According to Jones, Fortis’s available capital resources were more than capable of meeting these writedowns. However, it was unable to communicate this to the market.
“In retrospect, Fortis overstretched itself at the wrong time with regards to the purchase of ABN Amro, and the market moved against it in a way the group didn’t predict. And the capital was easily enough to absorb that. At the end of the day, Fortis has a communication problem because its capital needs were very badly explained.”
François Boissin, an analyst at Exane BNP Paribas, saw some merit in the idea that Fortis
had been felled by market overreaction. “In the end the losses will probably be far less than those expected by the market at the time.”
Citing its long-term capital position, he added government inaction to the list of fatal blows. “The group would probably have had sufficient capital to cover the eventual losses, given the recovery in the market since then. The problem was that other companies in similar positions, such as ING and Aegon, could look to state intervention, but Fortis could not count on the Belgian government.”
However, this did not mitigate the responsibility for failing to meet its short-term responsibilities. “Clearly its capital position was tight and it had a solvency problem. It did not have the available financial resources to cover the losses at that time and no other banks would lend to it. Fortis was technically insolvent.”
Another industry figure, speaking anonymously because of ongoing investigations into the bailout of Fortis by a Dutch court, the Belgian banking regulator and the European Commission, was more damning.
“In reality, what happened was the senior management was in denial about the group’s capital position. Investors were not convinced they could close the funding gap. Of course the communication policy was not great, but eventually the investors stopped believing the management.”

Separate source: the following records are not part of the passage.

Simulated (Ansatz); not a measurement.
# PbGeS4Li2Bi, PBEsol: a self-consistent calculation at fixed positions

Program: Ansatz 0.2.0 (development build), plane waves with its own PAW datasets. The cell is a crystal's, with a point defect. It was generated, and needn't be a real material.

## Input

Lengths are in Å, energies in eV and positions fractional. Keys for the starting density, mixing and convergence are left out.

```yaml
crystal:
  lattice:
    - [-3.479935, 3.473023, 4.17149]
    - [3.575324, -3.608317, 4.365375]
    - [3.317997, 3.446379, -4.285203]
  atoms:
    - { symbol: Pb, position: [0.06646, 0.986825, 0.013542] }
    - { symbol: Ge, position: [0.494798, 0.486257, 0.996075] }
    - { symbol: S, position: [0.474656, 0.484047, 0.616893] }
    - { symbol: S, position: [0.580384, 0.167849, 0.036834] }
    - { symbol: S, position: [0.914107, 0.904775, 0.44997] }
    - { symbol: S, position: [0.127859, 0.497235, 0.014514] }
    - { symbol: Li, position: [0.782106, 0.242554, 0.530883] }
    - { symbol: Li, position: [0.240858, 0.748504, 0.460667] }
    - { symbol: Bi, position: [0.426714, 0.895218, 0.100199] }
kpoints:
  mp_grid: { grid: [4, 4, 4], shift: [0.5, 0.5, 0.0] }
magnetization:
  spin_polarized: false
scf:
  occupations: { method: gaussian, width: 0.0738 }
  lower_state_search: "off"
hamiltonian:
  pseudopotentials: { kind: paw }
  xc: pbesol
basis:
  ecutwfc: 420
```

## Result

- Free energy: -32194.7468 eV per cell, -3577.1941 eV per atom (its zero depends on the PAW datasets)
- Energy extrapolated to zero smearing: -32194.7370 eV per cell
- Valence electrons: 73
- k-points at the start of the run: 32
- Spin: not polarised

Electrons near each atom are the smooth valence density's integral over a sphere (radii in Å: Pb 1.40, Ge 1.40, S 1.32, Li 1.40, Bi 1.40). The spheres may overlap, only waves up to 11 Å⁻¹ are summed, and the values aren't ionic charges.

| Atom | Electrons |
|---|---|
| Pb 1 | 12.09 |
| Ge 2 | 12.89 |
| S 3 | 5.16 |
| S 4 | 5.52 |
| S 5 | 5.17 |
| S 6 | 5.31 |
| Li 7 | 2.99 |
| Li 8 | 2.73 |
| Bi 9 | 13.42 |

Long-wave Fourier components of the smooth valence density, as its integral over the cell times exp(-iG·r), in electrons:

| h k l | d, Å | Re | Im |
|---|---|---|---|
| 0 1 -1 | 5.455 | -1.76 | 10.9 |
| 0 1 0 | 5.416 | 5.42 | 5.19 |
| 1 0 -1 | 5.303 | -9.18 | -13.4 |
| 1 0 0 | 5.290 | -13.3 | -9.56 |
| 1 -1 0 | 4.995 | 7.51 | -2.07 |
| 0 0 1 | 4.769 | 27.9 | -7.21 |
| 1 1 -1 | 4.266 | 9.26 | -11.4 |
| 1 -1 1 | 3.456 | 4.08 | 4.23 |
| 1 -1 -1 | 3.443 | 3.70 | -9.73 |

The industry figure continued: “The replacement CEO was clearly an interim figure and could not make the tough decisions. The issue was the capital shortage and at some point it didn’t matter what they said, they needed action. They decided to focus on the retail business and not the investors.”
Boissin was at pains to stress that the company was a reformed institution. “The current Fortis has no relationship to the previous incarnation. The overall balance sheet has been shored up and there is a very low level of risk overall.”